Director: Damien Chazelle
Starring: Emma Stone, Ryan Gosling
Year: 2016
After Billy Lynn’s Long Halftime Walk fell off the top of many Oscar watch lists, a replacement was needed to receive the excessive buzz that always flies around the #1 slot. La La Land was the film to step up into the breach, bravely deflecting attention from other awards hopefuls. But this movie isn’t just a pretty face, it has the potential to actually win, and win big. A modern Hollywood musical starring two of the hottest names in the industry, a dazzling hook of a song, a writer/director coming off back-to-back hits (Whiplash, 10 Cloverfield Lane); sounds like a recipe for success to me, and so La La Land prepared to not just draw fire but to shoot back, perhaps landing itself not just one, two, or three trophies, but a whole fleet, enough to rival the classic smashes of the past. Audiences who expect this to be the best film of the year might leave slightly disappointed, as it doesn’t exactly live up to its top billing, but there’s enough here to continue to call it one of 2016’s must sees, something you’d regret missing out on.
The lives of two California-dwelling, fame-seeking, romanticism-inclined young people intersect in the way that only the great loves of the movies can, starting a path for them both toward stardom and heartache. Mia is an actress, or she wants to be, showing up at audition after audition all over town just to be continually looked over. She serves coffee in the meanwhile, before the riches start pouring in, and is becoming increasingly disillusioned about the life she once dreamed of so fiercely. Sebastian is a jazz pianist, with music in his blood that boils away everything else. He imagines that someday he’ll open his own club, play the music that he wants to play, answer to no one, and really keep the old tradition of jazz alive in the way that it was meant to be cherished. These two romantics meet, fall in love, dream big together, but will have to sacrifice more than they were prepared to give up if they want to make it all work the way it does on the silver screen.

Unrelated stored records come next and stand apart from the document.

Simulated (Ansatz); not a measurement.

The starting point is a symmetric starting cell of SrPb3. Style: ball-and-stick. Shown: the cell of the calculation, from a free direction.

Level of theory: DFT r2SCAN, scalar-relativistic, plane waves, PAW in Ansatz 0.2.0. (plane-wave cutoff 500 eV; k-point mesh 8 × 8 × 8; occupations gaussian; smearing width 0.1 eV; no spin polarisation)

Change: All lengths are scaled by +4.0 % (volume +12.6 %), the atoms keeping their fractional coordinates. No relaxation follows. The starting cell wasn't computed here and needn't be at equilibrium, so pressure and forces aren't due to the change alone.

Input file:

With a beautiful song weaved in and out of a beautiful story set against a beautiful backdrop with two beautiful actors as our guides, La La Land is the epitome of California dreaming and will be remembered long after it’s gone as one of the most attractive movies ever made. Too much beauty and not enough substance? Perhaps, but then again, isn’t that Hollywood? This film represents the timeless air of the studios, the pool parties, the music, and the very sunshine of Los Angeles, while also creating a classic love story to play out across the shiny screen. There’s a lot to love here, and it’s easy to predict that some primed audiences will fall head over heels. The music is magical, the mood is sweet, romance is in the air, there’s an old Broadway revival flare to the dance numbers, and La La Land attempts a resurrection of the throwback way of making movies that’s definitely laudable.
But perfect, Best Picture-winning, a dazzling gem? Not quite, and although this film’s flaws might not keep it away from high praise nor should they earn the movie any scorn, its miss of the mark by just a hair is enough to move it down my list of this year’s best by a few slots. Whiplash is much better, can we just say that out loud? Chazelle’s only other feature is better than his second, making its mark with much more impact and using music much more artistically. Also, even though one or two of these songs are incredible, another couple fail completely, especially the first two numbers of the show. Speaking of that, Stone and Gosling aren’t singer/dancers, they’re actors, and so theatrically-inclined critics will easily spot voice and movement problems, some of which are impossible to overlook. The Last Five Years is a better musical, Birdman is a better drama, The Nice Guys is a better comedy, and studios are pumping out way too many Old Hollywood films right now, making La La Land just one of the more buoyant pieces in a flooded market. I’m not a cynical critic, I really enjoyed this movie, it’s a great experience, but, unfortunately, it simply isn’t one of the very best films of 2016. What it has going for it is its appeal, not its perfection, which opens it up to so many audiences in such a wonderful way, and could even gain it some well-deserved awards based solely on its heart. But its problems (Stone, pace, amateurism) keep it from reaching the heights that we might have expected and that may simply have been too lofty.